Beginning on January 1, 2015, South Sudan and The Gambia shall no longer be designated as beneficiary sub-Saharan African countries, general note 16(a) to the HTS is modified by deleting "Republic of South Sudan" and "Republic of The Gambia" from the list of beneficiary sub-Saharan African countries. Note 7(a) to subchapter II and note 1 to subchapter XIX of chapter 98 of the HTS are modified to delete "The Gambia" from the list of beneficiary countries. Further, note 2(d) to subchapter XIX of chapter 98 of the HTS is modified by deleting "The Gambia" from the list of lesser developed beneficiary sub-Saharan African countries.



BELOW IS THE PROCLAMATION


Proclamation on AGOA, Other Trade Acts

23 December 2014
THE WHITE HOUSE
Office of the Press Secretary
Washington, D.C.
December 23, 2014
TO TAKE CERTAIN ACTIONS UNDER THE AFRICAN GROWTH
AND OPPORTUNITY ACT AND FOR OTHER PURPOSES
- - - - - - -

BY THE PRESIDENT OF THE UNITED STATES OF AMERICA
A PROCLAMATION

1. In Proclamation 8921 of December 20, 2012, I determined that the Republic of Guinea-Bissau (Guinea-Bissau) was not making continual progress in meeting the requirements described in section 506A(a)(1) of the Trade Act of 1974 (the 1974 Act) (19 U.S.C. 2466a(a)(1)), as added by section 111(a) of the African Growth and Opportunity Act (title I of Public Law 106-200) (AGOA). Thus, pursuant to section 506A(a)(3) of the 1974 Act (19 U.S.C. 2466a(a)(3)), I terminated the designation of Guinea-Bissau as a beneficiary sub-Saharan African country for purposes of section 506A of the 1974 Act.

2. Section 506A(a)(1) of the 1974 Act authorizes the President to designate a country listed in section 107 of the AGOA (19 U.S.C. 3706) as a beneficiary sub-Saharan African country if the President determines that the country meets the eligibility requirements set forth in section 104 of the AGOA (19 U.S.C. 3703), as well as the eligibility criteria set forth in section 502 of the 1974 Act (19 U.S.C. 2462).

3. Pursuant to section 506A(a)(1) of the 1974 Act, based on actions that the Government of Guinea-Bissau has taken over the past year, I have determined that Guinea-Bissau meets the eligibility requirements set forth in section 104 of the AGOA and section 502 of the 1974 Act, and I have decided to designate Guinea-Bissau as a beneficiary sub-Saharan African country.

4. In Proclamation 8921 of December 20, 2012, I designated the Republic of South Sudan (South Sudan) as a beneficiary sub-Saharan African country for purposes of section 506A(a)(1) of the 1974 Act. In Proclamation 7657 of March 28, 2003, the President designated the Republic of The Gambia (The Gambia) as a beneficiary sub-Saharan African country for purposes of section 506A(a)(1) of the 1974 Act.

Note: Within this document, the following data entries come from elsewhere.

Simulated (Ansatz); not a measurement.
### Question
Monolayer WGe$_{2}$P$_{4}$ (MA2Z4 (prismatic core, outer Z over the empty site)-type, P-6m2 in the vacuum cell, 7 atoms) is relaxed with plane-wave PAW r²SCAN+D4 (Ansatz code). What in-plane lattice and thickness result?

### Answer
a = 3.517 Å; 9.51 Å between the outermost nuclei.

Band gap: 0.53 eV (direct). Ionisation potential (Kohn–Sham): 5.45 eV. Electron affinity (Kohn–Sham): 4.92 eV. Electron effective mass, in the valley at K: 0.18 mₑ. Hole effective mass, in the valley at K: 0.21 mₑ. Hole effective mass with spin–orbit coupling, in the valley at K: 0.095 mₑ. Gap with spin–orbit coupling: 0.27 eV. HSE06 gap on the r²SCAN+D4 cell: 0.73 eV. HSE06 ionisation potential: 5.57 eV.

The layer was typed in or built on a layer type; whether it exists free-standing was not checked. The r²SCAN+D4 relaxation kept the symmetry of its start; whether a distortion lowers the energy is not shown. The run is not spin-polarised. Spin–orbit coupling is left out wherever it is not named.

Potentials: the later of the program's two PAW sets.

5. Section 506A(a)(3) of the 1974 Act (19 U.S.C. 2466a(a)(3)), authorizes the President to terminate the designation of a country as a beneficiary sub-Saharan African country for purposes of section 506A, if he determines that the country is not making continual progress in meeting the requirements described in section 506A(a)(1) of the 1974 Act.

6. Pursuant to section 506A(a)(3) of the 1974 Act, I have determined that South Sudan and The Gambia are not making continual progress in meeting the requirements described in section 506A(a)(1) of the 1974 Act. Accordingly, I have decided to terminate the designation of South Sudan and The Gambia as beneficiary sub-Saharan African countries for purposes of section 506A of the 1974 Act, effective on January 1, 2015.

7. On April 22, 1985, the United States and Israel entered into the Agreement on the Establishment of a Free Trade Area between the Government of the United States of America and the Government of Israel (USIFTA), which the Congress approved in the United States-Israel Free Trade Area Implementation Act of 1985 (the "USIFTA Act") (19 U.S.C. 2112 note).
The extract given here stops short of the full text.